Homeopathic Democracy: The European Power Struggle over the Spitzenkandidaten

1. According to article 17(7), TEU “taking into account the elections to the European Parliament and after having held the appropriate consultations, the European Council, acting by a qualified majority, shall propose to the European Parliament a candidate for President of the Commission. This candidate shall be elected by the European Parliament by a majority of its component members”. There are several issues in this article, some of them we even had the opportunity to discuss before.

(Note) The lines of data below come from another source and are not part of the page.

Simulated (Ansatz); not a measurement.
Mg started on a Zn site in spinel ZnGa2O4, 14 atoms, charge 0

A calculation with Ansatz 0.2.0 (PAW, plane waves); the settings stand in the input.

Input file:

2. In fact, when talking about the President of the European Commission (EC) it is quite a stretch to state that there is an “election” by the European Parliament (EP). Politically inspired wording notwithstanding, the truth is that the European Council (ECON) holds most of the cards in the selection of EC’s President and the balance of power tends to favour this institution. There are also some notorious similarities between the position of the EP in relation to the ECON in the selection of the President of the EC and the position of the EP in relation to the Council in the consent legislative procedure. While it is possible to argue that there is an “indirectly-indirect election”[i], we believe that it would be more accurate to state that the Parliament approves and has veto power over the ECON’s choice.

3. However, the 2014 elections to the EP brought with them a rather interesting innovation: the Spitzenkandidaten (leading candidate). This procedure aims to give “direct” or at least “quasi-direct” democratic legitimacy to the President of the EC by tying the nomination to the EP’s elections. First the political parties choose their leading candidate, then the people vote, then the ECON and EP obey their will by confirming candidate chosen by the citizens[ii]. There is some debate on who should be nominated by the ECON and approved by the EP, the candidate from the party who won the most seats in the elections or the candidate from the coalition best placed to guarantee a passing majority. Under the current Spitzenkandidaten rules the second choice seems to make the most sense. Nevertheless, it seems likely that in the current European political climate the candidate from the biggest party will also be the best positioned to achieve a solid majority.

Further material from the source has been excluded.